Today while driving to meet someone for talmud study, I came to some road construction. The road was reduced to one lane, with flaggers [1] at each end. As is usual, cars accumulate at the "waiting" side until there's a backlog and then they switch directions. Today the traffic seemed to be moving very slowly (even for construction zones).

When I got to the middle of the stretch I saw why: there was a large opening in the middle of the road. Even in my Honda Fit, I went slightly onto the sidewalk to get through. It would have been much worse for larger vehicles.

Naturally, I found myself wondering about the halacha. The torah (Mishpatim, Exodus 21) tells us that if one opens a pit in the public thoroughfare and an animal falls in, the one who dug the pit is liable for the damage. The talmud (Bava Kamma 49b and nearby) has some discussion of this, including the case where the pit is covered which is deemed to be safe. But I saw nothing about pits that have active watchers like the construction workers. And while it might be there somewhere, I didn't see discussion about people falling in, and that might be different because people have more agency than oxen.

I wonder how Jewish law would handle the case where a driver, despite best efforts, took damage while driving around this pit, particularly if traffic behind precludes backing out of the situation. Would the Jewish court rule that the diggers of the pit were insufficiently cautious and are liable for the damage? Perhaps they would argue that the workers could have closed the road entirely for that block to avert the problem. Or would they rule that there was an active warning and the driver is responsible, even though there was no cover? Would it be different if the workers had taken a lunch break and put up a "caution" sign? Does it matter that it was a public-works project (like the wells discussed in the talmud) rather than something for private gain?

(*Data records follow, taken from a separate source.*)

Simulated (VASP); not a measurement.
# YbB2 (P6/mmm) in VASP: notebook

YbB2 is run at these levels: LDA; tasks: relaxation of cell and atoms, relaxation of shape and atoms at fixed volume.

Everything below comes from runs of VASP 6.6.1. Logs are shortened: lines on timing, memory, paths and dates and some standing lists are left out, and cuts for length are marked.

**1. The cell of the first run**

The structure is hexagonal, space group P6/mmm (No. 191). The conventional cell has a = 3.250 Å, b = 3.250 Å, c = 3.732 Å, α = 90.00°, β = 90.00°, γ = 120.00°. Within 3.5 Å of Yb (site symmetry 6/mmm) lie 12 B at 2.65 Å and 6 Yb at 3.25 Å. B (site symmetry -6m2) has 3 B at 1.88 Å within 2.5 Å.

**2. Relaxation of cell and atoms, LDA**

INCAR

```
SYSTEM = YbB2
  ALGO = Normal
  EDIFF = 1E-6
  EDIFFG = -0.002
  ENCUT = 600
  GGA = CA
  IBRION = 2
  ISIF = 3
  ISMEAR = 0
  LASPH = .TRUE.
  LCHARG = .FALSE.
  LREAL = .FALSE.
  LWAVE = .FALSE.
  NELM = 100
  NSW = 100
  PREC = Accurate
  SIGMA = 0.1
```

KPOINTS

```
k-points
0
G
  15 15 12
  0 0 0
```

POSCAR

As a practical matter, of course, the driver submits an insurance claim and nobody sues the government for damages. But I'm curious about the rabbinic answer, not the modern practical answer. I mentioned it to the rabbi I was studying with at the end of our session but we didn't dig into it. Maybe I'll ask on the Judaism community on Codidact.

[1] Not actually flags, but people holding the signs that say "stop" on one side and "slow" on the other to regulate flow through the zone. Is there a name for that role?